Hi
I am using Torch 1.7.1 and Cuda 10.1 in Titan XP.
but when i use .cuda() command,it always takes more than 10 mins.
According to the same problem answered before,i try to use torch.cuda.synchronize() before the .cuda() command,but synchronize still needs more than 10mins.
Is there anyway to accelerate this?
Here’s my code and result, thanks in advance.
import torch
from datetime import datetime
torch.cuda.set_device(2)
t1 = datetime.now()
torch.cuda.synchronize()
print(datetime.now() - t1)
for i in range(10):
x = torch.randn(10, 10, 10, 10) # similar timings regardless of the tensor size
t1 = datetime.now()
x.cuda()
print(i, datetime.now() - t1)
Thanks,but I’m not authorized to update gpu driver,thus i can only use cuda 10.1.
I tried to update pytorch to 1.8.1,which is the latest release i can get with cuda 10.1,but the problem remains.
Besides,the performance used to be great using pytorch 1.7.1,so i assume it is not the version problem.
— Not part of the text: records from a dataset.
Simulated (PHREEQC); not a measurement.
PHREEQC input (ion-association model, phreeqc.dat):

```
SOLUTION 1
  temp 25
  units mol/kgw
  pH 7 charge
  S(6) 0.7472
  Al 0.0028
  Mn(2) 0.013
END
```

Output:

The issue sounds a bit as if you are JIT compiling for your architecture.
Since you are using a Titan Xp, it should have a supported compute capability of 6.1. Do you have any other devices in this machine which might be older?
If so, could you mask the Titan Xp via export CUDA_VISIBLE_DEVICES=ID where ID denotes the GPU id and see if you are hitting the same issue again?